NEW YORK (CNNMoney) -- Hewlett-Packard Co. reported a rise in quarterly profit and sales on Tuesday that beat Wall Street's forecasts, but a dour outlook overshadowed those results.
The world's largest tech company lowered its sales forecast for the current quarter and fiscal year, citing the impact of the earthquake in Japan, weak demand for consumer personal computers and trouble in its services division.
HP's revised expectations were all well below Wall Street's forecasts, and shares of HP (HPQ, Fortune 500) fell by more than 7%.
The company said it is "working around the clock" to minimize the impact felt by the crisis in Japan, but HP still expects to take a $700 million hit to sales over the next six months. The big blow is due to reduced Japanese demand as well as supply constraints that have affected the entire tech industry.
Consumer PC sales have been slumping for the past several quarters, but demand took a turn for the worse over the past three months, as sales fell 23%. Sales of PCs to corporations were up 13%, but they could not make up for the sinking consumer business.
HP's IT services division also continued to struggle, with revenue growing just 2%. The company has long promised big numbers from its services unit, but growth has been tepid at best. Margins have expanded swiftly and significantly, but sales and profit have been largely unchanged over the past several years.
As a result, HP said Tuesday it is accelerating its previously announced plans to bring a much larger cloud computing component to its services business.
"HP has a solid strategy for services, but we haven't invested in the parts necessary for long-term success," said Léo Apotheker, HP's CEO, on a conference call with investment analysts. "As a result, our short-term margin expectations have been too high. That underinvestment has impacted our ability for sustainable growth in the long term."
That "underinvestment" refers to former HP CEO Mark Hurd's notorious cost-cutting measures. The company performed very well under Hurd's tenure, but some analysts believed his strategy sacrificed long-term success for short-term business.
HP CFO Cathie Lesjak said on the call that the company will need to ramp up its investment in "value-added services" to take advantage of long-term opportunities in services. That will weigh heavily on margins, but Apotheker said the alternative is to "be left with a business that is running out of steam."

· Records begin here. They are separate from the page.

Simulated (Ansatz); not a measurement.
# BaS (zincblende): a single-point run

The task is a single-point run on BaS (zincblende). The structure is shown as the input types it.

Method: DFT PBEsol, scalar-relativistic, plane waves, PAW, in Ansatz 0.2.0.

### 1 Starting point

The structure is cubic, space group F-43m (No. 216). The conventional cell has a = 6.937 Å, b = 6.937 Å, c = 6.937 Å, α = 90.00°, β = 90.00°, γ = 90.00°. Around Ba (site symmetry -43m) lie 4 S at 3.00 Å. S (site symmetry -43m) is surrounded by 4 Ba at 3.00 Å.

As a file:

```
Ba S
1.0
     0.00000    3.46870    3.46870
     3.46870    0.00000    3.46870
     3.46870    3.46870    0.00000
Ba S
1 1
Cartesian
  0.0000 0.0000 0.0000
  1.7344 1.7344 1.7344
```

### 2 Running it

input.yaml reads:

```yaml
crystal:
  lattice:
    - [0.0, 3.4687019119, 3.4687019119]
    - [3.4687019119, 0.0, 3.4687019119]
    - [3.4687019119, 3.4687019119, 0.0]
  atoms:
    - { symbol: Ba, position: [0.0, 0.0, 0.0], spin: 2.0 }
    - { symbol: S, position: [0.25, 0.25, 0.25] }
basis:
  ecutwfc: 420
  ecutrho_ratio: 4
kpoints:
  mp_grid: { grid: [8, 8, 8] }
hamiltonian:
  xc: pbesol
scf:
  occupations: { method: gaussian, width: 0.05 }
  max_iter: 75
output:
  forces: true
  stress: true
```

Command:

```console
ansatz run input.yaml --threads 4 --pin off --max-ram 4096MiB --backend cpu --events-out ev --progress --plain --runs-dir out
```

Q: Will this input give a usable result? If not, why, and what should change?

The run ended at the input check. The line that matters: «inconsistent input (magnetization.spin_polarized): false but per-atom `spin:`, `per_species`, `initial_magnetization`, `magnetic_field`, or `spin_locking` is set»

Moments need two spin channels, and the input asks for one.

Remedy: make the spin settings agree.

Lesjak said the transition will take time, and that the services division's revenue will continue to grow in just the single digits for the near future.
The company also said it is making some structural changes, including combining its tech services and networking businesses as well as finding an executive vice president to oversee the services business. In the interim, Ann Livermore, head of HP's enterprise business, will take charge of services.
As a result of the weakness stemming from Japan, consumer PC sales and services, the company said it expects earnings of $5 per share on sales of $129 billion to $130 billion for the fiscal year. Previously, the company said it had expected a profit of $5.20 to $5.28 per share on revenue of $130 billion to $131.5 billion.
For the current quarter, HP expects profit of 90 cents per share on sales of $31.1 billion to $31.3 billion. Other businesses performed well, including servers and software, sales of which grew by 15% and 17% respectively.
In March, Apotheker unveiled the company's new strategy, in which both of those higher-margin businesses would become a greater focus within the company. Apotheker previously was the head of German software giant SAP (SAP).
Overall, the Palo Alto, Calif.-based company said net income for the fiscal second quarter, ended April 30, rose to $2.3 billion, or $1.05 per share. That's up 5% from a year earlier.
Results included a one-time charge of 19 cents per share. Without the charge, HP said it earned $1.24 per share. Analysts polled by Thomson Reuters, who typically exclude one-time items from their estimates, forecasted earnings of $1.21 per share.
Sales rose 3% to $31.6 billion, topping analysts' forecasts of $31.5 billion.
HP announced its earnings one day earlier than originally scheduled. On Monday, Bloomberg published a report citing an internal memo in which Apotheker warned top HP executives that the company would be bracing for "another tough quarter" in July.
Rival Dell (DELL, Fortune 500) is set to announce its quarterly earnings after the closing bell Tuesday.